So my recently turned 5 year old seems to be forming very intense friendships and will then be quite rude to other children trying to join in. She had this issue first at school where she was very close friends with a girl, then suddenly started playing with a new girl and would tell the other one she didn’t want to be her friend anymore and would just stop playing with her. More recently at her birthday party she would just play with this same girl and was making her cousin cry because she was pushing him away. Now we have just been to a birthday party and she made a new friend there but would then tell other children she didn’t want to play with them and during the photos got on a strop for not wanting to stand next to the birthday boy.
The first time this happened I was literally giving birth so my husband was dealing with it and doing the school runs so I didn’t really realise how much she was really being quite mean to the other child being left out. That poor girl is such a sweet girl, I hate that she does that. That time we would speak to her and tell her she can play with three children and getting her to think how she would feel if she was being left out or if someone told her they didn’t want to play with her.

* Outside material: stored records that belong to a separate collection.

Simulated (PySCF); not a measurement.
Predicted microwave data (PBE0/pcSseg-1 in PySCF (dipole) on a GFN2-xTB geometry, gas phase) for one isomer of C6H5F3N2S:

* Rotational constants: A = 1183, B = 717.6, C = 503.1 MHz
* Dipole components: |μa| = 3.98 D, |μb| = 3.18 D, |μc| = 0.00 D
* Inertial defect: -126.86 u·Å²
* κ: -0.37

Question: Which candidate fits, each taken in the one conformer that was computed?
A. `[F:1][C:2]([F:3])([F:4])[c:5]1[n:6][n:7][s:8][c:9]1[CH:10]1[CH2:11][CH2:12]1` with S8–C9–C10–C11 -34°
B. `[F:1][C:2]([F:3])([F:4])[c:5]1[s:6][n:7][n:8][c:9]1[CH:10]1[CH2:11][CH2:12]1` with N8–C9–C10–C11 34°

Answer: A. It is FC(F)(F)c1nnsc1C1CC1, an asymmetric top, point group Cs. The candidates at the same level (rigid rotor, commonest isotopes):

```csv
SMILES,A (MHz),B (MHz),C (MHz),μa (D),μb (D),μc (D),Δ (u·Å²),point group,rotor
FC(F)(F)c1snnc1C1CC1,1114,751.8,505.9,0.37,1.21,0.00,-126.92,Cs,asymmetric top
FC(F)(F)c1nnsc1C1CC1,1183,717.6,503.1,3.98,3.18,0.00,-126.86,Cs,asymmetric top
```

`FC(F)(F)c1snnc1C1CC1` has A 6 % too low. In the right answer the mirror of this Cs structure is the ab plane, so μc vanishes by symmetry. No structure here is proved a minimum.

At her birthday party I would go over to her and tell her she needs to play with her cousin as well and she’s not allowed to close anyone away, especially her cousin who is so important to her. When I told her she would include him but as soon as I wasn’t watching she would do the same again. Today I saw it happening again and I got really angry said that behaviour is not acceptable you can make friends but you can’t then close other children off, you play with everyone or we are going home. I didn’t then see this happening again.
we do playdates with kids at school and this hasn’t come up then, so seems to be more when there’s a lot going on. But how should I manage this behaviour from her? She has sensory processing difficulties so get overwhelmed easily and I think she genuinely finds it difficult to manage playing with several children in a busy environment, but non the less her behaviour is absolutely not acceptable.